This code is similar to the code discussed in yhat’s post, Predicting customer churn with scikit-learn, so instead of describing the lines of code in detail I’ll summarize the sections of code. At the top, we import all of the functions we’re going to use to manage and transform the data, estimate the models, perform k-fold cross-validation, and evaluate the performance of the models.

Next, we read the data into a Pandas data frame and create a new binary variable named ‘y’ that equals 1.0 for red wines and 0.0 for white wines. Next, we specify which variables are going to serve as the independent, explanatory, predictor variables and transform them into a matrix. At this point, we print the number of rows and columns in the analysis data set and print the baseline, benchmark accuracy we achieve by naïvely predicting all of the observations to be zeros (i.e. the majority of the observations are zeros). Hopefully, the performance of our predictive models will surpass this benchmark performance!

Next, we center and scale the predictor variables so they all have a mean of zero and a standard deviation of one. These transformations help ensure that the learning algorithms and predictive performance of the statistical models aren’t influenced by the predictor variables’ units of measurement.

Next, we define a function for performing k-fold cross-validation. The function specifies a particular random state to be consistent with skll’s default random state. It also includes a few print statements so you can see the folds being processed and see how long the cross-validation takes for different models. You can find an example of stratified k-fold cross-validation, a related procedure that attempts to balance the percentage of observations from each class in each fold, in Bugra’s blog post, An Introduction to Supervised Learning via Scikit Learn. This post also demonstrates how to produce plots of training and test errors, confusion matrices, and variable importance scores.

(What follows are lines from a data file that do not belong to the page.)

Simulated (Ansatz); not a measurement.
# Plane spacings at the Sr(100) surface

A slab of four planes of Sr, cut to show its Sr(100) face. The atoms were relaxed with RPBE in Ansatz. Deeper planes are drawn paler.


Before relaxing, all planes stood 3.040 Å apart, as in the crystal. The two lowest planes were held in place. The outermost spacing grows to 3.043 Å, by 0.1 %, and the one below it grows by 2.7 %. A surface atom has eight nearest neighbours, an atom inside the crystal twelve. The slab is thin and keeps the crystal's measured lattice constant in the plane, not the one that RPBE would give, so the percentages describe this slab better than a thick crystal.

Finally, we run cross-validation with four predictive models, (1) k-nearest neighbors, (2) logistic regression, (3) random forest, and (4) support vector machines and report on their performance with an accuracy score, a confusion matrix, and a classification report. The confusion matrix shows the number of correctly classified observations along the main diagonal and the classification report includes information on precision, recall, f1-score, and support for each category.

One final point is that the support vector machine section demonstrates how to use grid search to select optimal parameters for the model. To be consistent with skll’s grid search defaults, I instructed grid search to use 3-fold cross-validation, a particular random state, and accuracy to determine the optimal values for C and gamma. This 3-fold cross-validation takes place within the 10-fold cross-validation taking place to measure the model’s predictive performance.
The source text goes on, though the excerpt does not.